Yet another take on the deflation and inflation argument…

by drwasho on Jan 20, 2010

Happy new year one and all,

So far Aussienomics has had over 200 000 web-hits since it's inception!  That is truly amazing stuff, thanks for supporting the website and please feel free to comment on any of our articles, we love the interaction.

I was paying a visit to Steve Keen's website, as I often do from time to time, when I came across his repost article from Mish Shedlock.  Mish, a well known Austrian school commentator, was making the case that the economy was going to experience a very severe debt deflationary depression (the dreaded triple D).  This of course fits in perfectly with Steve Keen's long term views for America and Australia.  It is an excellent article, and he's written other similar articles of a high quality that he links to.  The main points of the article were:

"1) Lending comes first and what little reserves there are (if any) come later.
2) There really are no excess reserves.
3) Not only are there no excess reserves, there are essentially no reserves to speak of at all. Indeed, bank reserves are completely “fictional”.
4) Banks are capital constrained not reserve constrained.
5) Banks aren’t lending because there are few credit worthy borrowers worth the risk."

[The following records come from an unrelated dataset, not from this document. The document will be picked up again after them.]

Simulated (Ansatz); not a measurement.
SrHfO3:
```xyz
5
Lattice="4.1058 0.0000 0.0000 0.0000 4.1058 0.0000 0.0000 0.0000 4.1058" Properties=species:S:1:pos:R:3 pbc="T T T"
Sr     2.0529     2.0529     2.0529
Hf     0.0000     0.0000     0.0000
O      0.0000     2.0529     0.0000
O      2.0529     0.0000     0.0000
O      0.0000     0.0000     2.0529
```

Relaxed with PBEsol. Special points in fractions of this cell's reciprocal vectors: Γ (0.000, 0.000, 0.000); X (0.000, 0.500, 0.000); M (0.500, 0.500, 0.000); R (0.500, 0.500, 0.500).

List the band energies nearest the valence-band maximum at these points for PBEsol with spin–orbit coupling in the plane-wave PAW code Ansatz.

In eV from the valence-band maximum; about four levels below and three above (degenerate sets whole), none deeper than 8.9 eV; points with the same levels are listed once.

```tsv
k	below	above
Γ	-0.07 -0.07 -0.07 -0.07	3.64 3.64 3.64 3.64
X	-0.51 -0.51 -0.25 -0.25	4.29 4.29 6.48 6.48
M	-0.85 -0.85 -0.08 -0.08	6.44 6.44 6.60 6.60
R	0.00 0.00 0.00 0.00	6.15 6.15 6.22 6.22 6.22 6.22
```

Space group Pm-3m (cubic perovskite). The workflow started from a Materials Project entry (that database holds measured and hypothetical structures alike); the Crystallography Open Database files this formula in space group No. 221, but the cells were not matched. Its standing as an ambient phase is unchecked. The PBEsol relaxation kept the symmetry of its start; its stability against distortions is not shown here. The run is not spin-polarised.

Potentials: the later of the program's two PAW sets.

His overall assessment of the deflation/inflation debate can be summarized by his concluding remarks from an article entitled 'Fiat World Mathematical Model':

"What happens next depends somewhat on the political will of the central banks and politicians. However, it depends more on the psychology of the borrowers. If consumers and businesses refuse to spend and instead pay back debts (or default on them along with rising unemployment), the picture simply is not inflationary, at least to any significant decree.

The credit bubble that just popped exceeded that preceding the great depression, not just in the US but worldwide. Thus, it is unrealistic to expect the deflationary bust to be anything other than the biggest bust in history. Those looking for hyperinflation or even strong inflation in light of the above, are simply looking at the wrong model.

At some point the market value of credit will start expanding again, but that is likely further down the road, and weaker in scope than most think."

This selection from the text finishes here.